The re-election of Barack Obama may well be back on. After watching the economy tank and the president struggling to make his promised sweeping reforms, many American swing voters were in a state of intense deliberation — Obama 2.0 or something new?
But the economic picture is improving – and while jobs continue to be created and unemployment falls, the Republicans are involved in bitter exchanges and political gaffes, leaving Obama’s opinion ratings continually improving.
Dana Milbank recently wrote in the Washington Post that:
While Romney embraces the birther billionaire Donald Trump, he has ceded to Obama the political center. The day after Romney indelicately announced that he was “not concerned about the very poor,” Obama spoke at the National Prayer Breakfast about his affection for the Rev. Billy Graham and about “the biblical call to care for the least of these — for the poor; for those at the margins of our society.
It now seems that the Obama campaign is gaining momentum in the areas that matter most — key swing states.

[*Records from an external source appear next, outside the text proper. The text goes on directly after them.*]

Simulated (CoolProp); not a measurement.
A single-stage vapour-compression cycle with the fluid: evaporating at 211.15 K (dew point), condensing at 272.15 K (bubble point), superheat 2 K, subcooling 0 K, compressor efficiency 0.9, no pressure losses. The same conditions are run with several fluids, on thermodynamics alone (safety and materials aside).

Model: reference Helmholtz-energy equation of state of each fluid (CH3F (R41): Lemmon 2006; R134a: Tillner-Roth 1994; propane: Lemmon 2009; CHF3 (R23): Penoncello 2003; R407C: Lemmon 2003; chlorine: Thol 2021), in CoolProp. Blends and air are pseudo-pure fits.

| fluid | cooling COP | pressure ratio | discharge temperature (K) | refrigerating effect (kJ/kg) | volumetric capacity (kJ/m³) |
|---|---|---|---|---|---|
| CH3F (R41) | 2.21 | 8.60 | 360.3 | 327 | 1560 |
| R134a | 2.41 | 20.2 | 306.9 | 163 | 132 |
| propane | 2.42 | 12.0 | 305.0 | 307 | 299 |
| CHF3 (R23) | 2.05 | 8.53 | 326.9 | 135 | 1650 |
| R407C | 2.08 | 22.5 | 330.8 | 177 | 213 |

Fox News conducted a poll late on Wednesday. It analyses voters in 10 battleground states — Colorado, Nevada, New Mexico, Iowa, Ohio, Pennsylvania, Wisconsin, Florida, North Carolina and Virginia and it would seem that in those states, which are key to his chances of re-election, he is performing better than the Republican alternatives.
Dana Blanton at Fox News explains:
The swing-state voters back Obama over Romney by 8 percentage points and Santorum by 9 points.
Obama tops Paul by 12 points in the poll. Gingrich lags farthest behind Obama, as voters in these key states prefer the president to the former Speaker by 20 points.
Chris Stirewalt adds:
It’s getting harder for Republicans to argue that their protracted nomination process isn’t doing serious damage to their chances of unseating President Obama in the fall.
The latest FOX News swing state poll has some sobering news for the Republicans. Not only do both of their current frontrunners, Rick Santorum and Mitt Romney, trail nationally (Romney trails by 5 points in all states, Santorum by 12), but they lose in the 10 key states that are likely to decide the election.
It is arguably Romney’s poll demise which is most striking. A few weeks ago Romney appeared to be the the certain winner of the Republican nomination race. The data now suggests a very different story. In states such as Florida, where Republican voters tend to consider themselves as moderates, he does just fine. But among the Republican core voters, he is treated with suspicion. Rick Santorum, who was seen as lagging behind before his recent wins, is now arguably the most viable winner of the GOP race.
On the Guardian website Michael Cohen explains pointing to two polls that paint a bleak picture for Romney and give hope to his Republican rival Rick Santorum:
What should be most daunting for Romney is the Rasmussen and PPP polls track likely voters, rather than simply registered voters. Romney’s polling numbers within the GOP remain where they’ve been for much of the year – around 25-35% support, and rarely much higher.
To beat an incumbent, the stars need to be clearly aligned in one’s favor. There is very little to date that suggests this is the case for Mitt Romney.
He remains the Republican candidate who Republicans might support if they have to – but that guy in the sweater vest seems like he might be more fun.